Enid Blyton, the consummate old-fashioned storyteller, is going the way of Walt Disney. With the 100th anniversary of her birth tomorrow, she has become a corporation, and the owners of Noddy and Big Ears plan to exploit their portfolio of "brand names" to cash in on the centenary party.

Dismissed for years as badly written and politically incorrect, Blyton's work is again finding favour, and the aggressive marketing which accompanies the celebrations will harness this new-found respectability.

The ultimate prize is a share of the US market, where her characters will be pitted against the giants from the Disney Corporation.

Set up in January 1996 after Trocadero plc bought the publishing and merchandising rights from the Blyton family-run firm Darrell Waters Ltd, The Enid Blyton Company was founded specifically to exploit the largely untapped commercial potential of Blyton's literary estate.

Samantha Paynter, the company's marketing manager, sees the centenary as the ideal opportunity: "The media's coverage of the centennial has encouraged the Blyton revival. This has made it much easier to negotiate deals which will allow us to break into new markets."

The company has already struck a deal for a pounds 5m cartoon series, based on the Noddy characters, to be made and screened in North America. With extensive airtime agreed with US broadcasters PBS, and merchandising tie- ins of all kinds planned, the profits are potentially enormous.

Back in Britain, the company has benefited from Blyton's rehabilitation as a writer. In April the National Centre for Research in Children's Literature acknowledged the imaginative power of her books, declaring them a "thumping good read". Tomorrow English Heritage will unveil a blue plaque at Southernhay in Surbiton, the house where Enid Blyton penned her first book, Child Whispers.

As the result of such attention Ms Paynter estimates they are attracting 1 million new readers each year. To her the appeal is obvious: "If you look at the values inherent within the work, you see it is empowering for children. Through their imaginations they can experience the freedoms their generation no longer enjoy."

But if her reputation as a writer is on the up, recent allegations of infidelity and child neglect have tarnished the image of cosy domesticity Blyton projected through her stories.
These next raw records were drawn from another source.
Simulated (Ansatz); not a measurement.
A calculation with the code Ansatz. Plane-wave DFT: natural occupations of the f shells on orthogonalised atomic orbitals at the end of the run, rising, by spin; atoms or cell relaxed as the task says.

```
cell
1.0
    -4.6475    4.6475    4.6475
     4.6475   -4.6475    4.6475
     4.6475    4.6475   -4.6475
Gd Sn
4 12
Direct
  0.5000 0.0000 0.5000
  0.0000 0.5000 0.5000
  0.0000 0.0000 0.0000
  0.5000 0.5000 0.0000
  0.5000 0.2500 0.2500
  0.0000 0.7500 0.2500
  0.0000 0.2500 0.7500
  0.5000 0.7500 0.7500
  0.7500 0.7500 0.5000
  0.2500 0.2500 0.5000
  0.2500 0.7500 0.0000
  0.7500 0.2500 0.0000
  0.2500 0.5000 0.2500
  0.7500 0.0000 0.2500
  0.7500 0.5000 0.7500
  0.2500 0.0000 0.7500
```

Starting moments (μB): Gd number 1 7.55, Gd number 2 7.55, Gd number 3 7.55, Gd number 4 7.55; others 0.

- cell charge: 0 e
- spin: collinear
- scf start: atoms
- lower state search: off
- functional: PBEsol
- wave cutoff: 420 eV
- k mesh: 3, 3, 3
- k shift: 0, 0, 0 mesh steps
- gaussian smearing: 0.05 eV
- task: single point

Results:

Tony Summerfield, of the Enid Blyton Literary Society, draws a distinction between the woman and the writer: "People forget that she was a writer, and it's her work that she's remembered for. Its value is unaffected by what may or may not have gone on in her private life."

The public clearly agrees, with annual book sales averaging 8.5 million - boosted by around 15 per cent this year after the launch of centennial editions of her most famous collections. The Enid Blyton Festival being staged today at the Edinburgh Book Fair will no doubt give sales a further lift.